Physics of Language Models: Part 4.2, Canon Layers at Scale where Synthetic Pretraining Resonates in Reality

Author: Zeyuan Allen-Zhu

Welcome to this code repository for the Physics of Language Models series. This repository provides all the resources required to reproduce results from the series' Part 4, as well as relevant contributions from Parts 1, 3.1, and 3.3. Below, we describe the key components of this release.

📑Repository Contents

🔴 Data Generators: `data-synthetic-pretrain` and `data-reallife-eval`

The synthetic pretraining playground includes the Depo, Brevo, Capo, Mano, and Lano datasets introduced in Physics of Language Models: Part 4.1 — Architecture Design and the Magic of Canon Layers. Three are trivial to reimplement; the remaining two are provided here:

Lano — also featured in Part 1: Learning Hierarchical Language Structures.
Capo — includes bioS and bioR generators from Part 3.1: Knowledge Storage and Extraction and Part 3.3: Knowledge Capacity Scaling Laws.
Depo, Brevo, Mano — includes Depo1, Depo2, Brevo1, Brevo2 and Mano datasets used in Part 4.1: Architecture Design and the Magic of Canon Layers.

The real-life experiments in Part 4.1 also used the following evaluation tasks:

multi-hop — a birth-year multi-hop in-context retrieval task, arguably the simplest and most natural real-life multi-hop benchmark.
Babilong — slightly modified few-shot prompts from the original Babilong evaluation setup.

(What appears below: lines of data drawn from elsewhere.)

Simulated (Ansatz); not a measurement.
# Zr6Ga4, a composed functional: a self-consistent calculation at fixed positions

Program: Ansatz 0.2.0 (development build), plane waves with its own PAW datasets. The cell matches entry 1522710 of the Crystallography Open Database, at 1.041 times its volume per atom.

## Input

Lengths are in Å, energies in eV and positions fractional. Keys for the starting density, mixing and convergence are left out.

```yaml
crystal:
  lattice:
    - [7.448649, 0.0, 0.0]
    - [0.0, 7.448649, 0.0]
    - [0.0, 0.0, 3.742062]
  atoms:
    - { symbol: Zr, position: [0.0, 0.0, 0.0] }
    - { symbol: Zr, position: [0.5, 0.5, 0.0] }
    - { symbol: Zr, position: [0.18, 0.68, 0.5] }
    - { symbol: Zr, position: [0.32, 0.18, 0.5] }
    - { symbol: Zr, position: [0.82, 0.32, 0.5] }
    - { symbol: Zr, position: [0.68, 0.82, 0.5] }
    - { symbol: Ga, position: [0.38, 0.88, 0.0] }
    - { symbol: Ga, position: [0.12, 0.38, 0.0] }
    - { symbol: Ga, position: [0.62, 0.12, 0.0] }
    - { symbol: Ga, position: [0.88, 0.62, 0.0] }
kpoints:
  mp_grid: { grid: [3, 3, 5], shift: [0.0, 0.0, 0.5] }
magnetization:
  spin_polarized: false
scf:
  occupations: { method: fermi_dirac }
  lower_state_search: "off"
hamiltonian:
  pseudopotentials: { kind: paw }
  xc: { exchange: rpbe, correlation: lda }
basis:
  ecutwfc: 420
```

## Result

🔴 `huggingface` and `huggingface_linear`

Huggingface-style models that add Canon layer supports, as highlighted in Physics of Language Models: Part 4.1:

Current models:
- LlamaCanon: Includes Canon layers, QK-norm, and partial RoPE support (see huggingface)
- GLA (with GLA5 modifications), GDN (with GDN2 modifications), and Mamba2 models (see huggingface_linear)

🔴 `lingua_modified`

A modified version of Meta’s Lingua codebase which is optimized for efficient pretraining. Key modifications include:

For Transformer(Llama) training:
- Added support for Canon-ABCD layers, QK-norm, z-loss, and partial RoPE for Transformer.
- Compatibility with the above Hugging Face LlamaCanon model (bonus: a load_from_lingua_state method for seamless loading of Lingua state_dicts).

cd lingua_modified
python -m lingua.stool script=apps.main.train nodes=1 config=apps/main/configs/canon_1B.yaml account=<bla> qos=<bla>

For Linear model (GLA/GDN/Mamba2) training:
- Added support for Canon-AbCD layers
- Using low-rank gating on GLA / GDN (codenames GLA5 and GDN2)

cd lingua_modified
python -m lingua.stool script=apps.gla.train nodes=1 config=apps/gla/configs/gla5_1B.yaml account=<bla> qos=<bla>
python -m lingua.stool script=apps.gla.train nodes=1 config=apps/gla/configs/gdn2_1B.yaml account=<bla> qos=<bla>
python -m lingua.stool script=apps.gla.train nodes=1 config=apps/gla/configs/mamba2_1B.yaml account=<bla> qos=<bla>

🔴 `canon_llama_recipes`

Comprehensive training recipes (YAML files) for reproducing our 16 released Llama/LlamaCanon model weights on Hugging Face.

🔴 `canon_llama_results`

Complete evaluation results for the 16 released Llama models:

Strong controlled experiments to highlight the benefits of Canon layers by comparing Llama vs. LlamaCanon in real-world pretraining settings.
Includes interactive training-time charts for benchmarks like MMLU.
Benchmarks our models against other open-source models, demonstrating that we have conducted evaluations in a realistic pretraining setup rather than relying on artificial scenarios.

🔴 `canon_linear_recipes`

Comprehensive training recipes (YAML files) for reproducing our 48 linear model weights (GLA5/GDN2/Mamba2 with and without Canon layers).

🔴 `canon_linear_results`

Complete evaluation results for the 48 linear models vs 18 Llama models.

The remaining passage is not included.